President Donald Trump put the kibosh on a White House practice that went forth under Barack Obama — the voluntary releasing of visitors’ logs.
Obama, under fire for his inability to uphold transparency vows he made on the campaign trail, announced his administration would voluntarily give the public looks at the White House visitors’ logs. But Trump’s administration decided against that practice.
National security, for one, a spokesman said.
From The Hill:
“White House communications director Mike Dubke released a statement citing “the grave national security risks and privacy concerns of the hundreds of thousands of visitors annually.”
“A limited number of records of visitors to White House departments, such as the Office of Management and Budget and U.S. Trade Representative, will be accessible through Freedom of Information Act requests. But most will not, including those that apply to the president and his senior staff.
“The announcement angered ethics and good-government watchdogs, who argue the public has the right to know who is visiting the White House.
“Three such organizations sued the administration in federal court this week, demanding the logs be released.

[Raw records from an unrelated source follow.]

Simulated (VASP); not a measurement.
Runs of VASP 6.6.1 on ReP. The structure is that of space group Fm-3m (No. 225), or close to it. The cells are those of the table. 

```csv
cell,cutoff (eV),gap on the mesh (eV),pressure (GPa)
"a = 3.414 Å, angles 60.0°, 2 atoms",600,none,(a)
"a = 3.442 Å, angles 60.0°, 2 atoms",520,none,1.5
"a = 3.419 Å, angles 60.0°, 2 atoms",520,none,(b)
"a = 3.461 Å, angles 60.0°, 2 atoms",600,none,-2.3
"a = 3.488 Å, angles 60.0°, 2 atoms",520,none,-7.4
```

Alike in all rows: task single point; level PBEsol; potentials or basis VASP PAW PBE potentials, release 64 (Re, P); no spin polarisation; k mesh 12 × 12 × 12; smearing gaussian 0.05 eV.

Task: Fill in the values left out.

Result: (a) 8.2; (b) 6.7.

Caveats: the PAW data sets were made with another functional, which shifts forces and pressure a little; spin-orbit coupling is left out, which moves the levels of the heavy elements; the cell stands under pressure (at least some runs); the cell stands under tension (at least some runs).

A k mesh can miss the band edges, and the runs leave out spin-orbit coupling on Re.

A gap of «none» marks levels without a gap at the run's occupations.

“‘It’s disappointing that the man who promised to ‘drain the swamp’ just took a massive step away from transparency by refusing the release the White House visitor logs that the American people have grown accustomed to accessing over the last six years,’ Noah Bookbinder, executive director of Citizens for Responsibility and Ethics in Washington, said in a statement.
“Bookbinder said the records ‘provide indispensable information about who is seeking to influence the president.’
“Under the Trump administration’s policy, the records will be kept secret until five years after the president leaves office.”